Issues of rising demands on electricity and its strain on the planet’s natural resources are a global problem. However, one country is paving the way towards reducing our reliance on traditional electricity sources. Forest Ray discovers how Argentina is raising the bar in sustainability through its innovative use of climate-sensible buildings – that is, smart design that makes use of the local climate
With increasing concerns over energy and climate security going hand in hand with our demand for electricity, the South American country of Argentina has set itself the admirable goal of generating 20 per cent of its electricity from renewable sources by 2020. Currently only two per cent of its electricity is renewable, so does this seem like an achievable goal? And just how does Argentina plan on going about it?
Architects and researchers in the Argentine city of Mendoza (main image) are developing ways to lower the demand for electricity through innovative climate-sensible buildings and urban spaces. Called ‘bioclimatic urban designs’ (to denote their relationship between their inhabitants and the local climate) these buildings are designed to take advantage of said climate and passively maximize human comfort.
So how much energy are we talking about here? Dr. Alfredo Esteves, a sustainable housing project leader at Argentina’s National Scientific and Technical Research Council in Mendoza (shortened to CONICET in Spanish), explains that, on average, residential electricity needs account for 25–30 per cent of a city’s total demand. If widely deployed, bioclimatic urban designs could lower this number to single digits. This, he says, would make reaching that 20 per cent goal considerably easier.
The houses that Dr. Esteves and others design use spacing and orientation towards light sources, as well as heat-trapping materials, to minimize the need for a house to be heated, while simultaneously allowing it to remain cool in the summer. Think of it as super clever insulation.
The situation in Argentina, he explains, used to be that houses were designed and built as quickly as possible, to house workers moving from the countryside into cities. Over the years, Argentina’s urban migration has slowed and cycles of energy and fiscal crises have given priority to the need for affordable energy.

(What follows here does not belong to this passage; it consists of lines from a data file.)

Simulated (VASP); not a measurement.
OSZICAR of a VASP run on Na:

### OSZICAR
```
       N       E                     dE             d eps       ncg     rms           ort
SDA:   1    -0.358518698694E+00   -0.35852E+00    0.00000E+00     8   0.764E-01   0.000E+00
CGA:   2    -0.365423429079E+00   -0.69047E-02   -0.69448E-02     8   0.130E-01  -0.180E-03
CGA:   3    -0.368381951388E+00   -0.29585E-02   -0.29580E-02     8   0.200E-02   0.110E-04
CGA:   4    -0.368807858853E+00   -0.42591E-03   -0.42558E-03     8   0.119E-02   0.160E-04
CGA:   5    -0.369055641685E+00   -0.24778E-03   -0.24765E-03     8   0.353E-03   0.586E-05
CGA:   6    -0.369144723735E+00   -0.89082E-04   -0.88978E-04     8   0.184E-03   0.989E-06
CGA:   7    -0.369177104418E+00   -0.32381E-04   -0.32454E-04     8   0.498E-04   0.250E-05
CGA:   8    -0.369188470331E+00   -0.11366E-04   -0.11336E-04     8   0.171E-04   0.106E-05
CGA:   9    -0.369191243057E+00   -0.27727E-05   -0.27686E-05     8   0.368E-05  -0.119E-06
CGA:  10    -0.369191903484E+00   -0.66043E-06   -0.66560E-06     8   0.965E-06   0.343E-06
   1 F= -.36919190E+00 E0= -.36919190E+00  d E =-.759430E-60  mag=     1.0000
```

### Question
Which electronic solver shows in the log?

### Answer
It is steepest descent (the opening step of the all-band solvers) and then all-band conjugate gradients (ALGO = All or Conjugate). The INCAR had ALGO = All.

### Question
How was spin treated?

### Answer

Parallel to the design of houses, Dr. Claudia Martinez, also of CONICET, redesigns streets and sidewalks in order to reduce air pollution. She does this through more efficient traffic flow and a reduction of the urban ‘heat island’ effect (an urban area that is significantly warmer than its surrounding areas due to factors such as people, cars, etc). She does this through the use of improved pavements and climate-adapted trees for shade. Importantly, Dr. Martinez incorporates community participation into her work. In this way, she hopes that residents will not only feel invested in their community development, but will also be more active in conservation generally and in pressuring their politicians to support sustainability efforts.
Ultimately, political support is the main obstacle to a wider rollout of bioclimatic projects. Support from the Institute of Provincial Housing and the Ministry of Infrastructure is needed to carry out any building project. Leadership turnover, however, leads to critical gaps in data acquisition from past bioclimatic housing projects, which could be used to improve and expand upon future trials.
As 2020 fast approaches, reducing electrical demand seems an increasingly logical option. How vigorously it will be pursued remains to be seen.
Here are three other cities that are taking steps to reduce their energy impact:
In contrast to Mendoza’s focus on small residential structures, Singapore goes big. Skyscrapers feature green walls and rooftops, indoor food gardens and other energy efficiency features. One reason that Singapore can afford to go big in its green designs is that, unlike Mendoza, it does not sit on any geologic fault lines. It is also a much more metropolitan place, whereas Mendoza, as an agricultural area, invests more of its capital into that sector and the rural communities that support it.
New York City
Although NYC has its own housing crisis, the bigger issue there is the affordability of available units, rather than the need for more energy-efficient ones. The city government’s biggest green infrastructure projects focus on improving stormwater management and wastewater treatment. Increasingly powerful storms and a growing population put millions of dollars of strain on the city’s ageing infrastructure.
With less name-recognition than the cities listed above, Boise is focusing on becoming one of the United States’ most livable cities. Since 2015, it has mandated that by 2030, new city buildings must be zero-net energy and that existing buildings must reduce their energy usage by 50 per cent.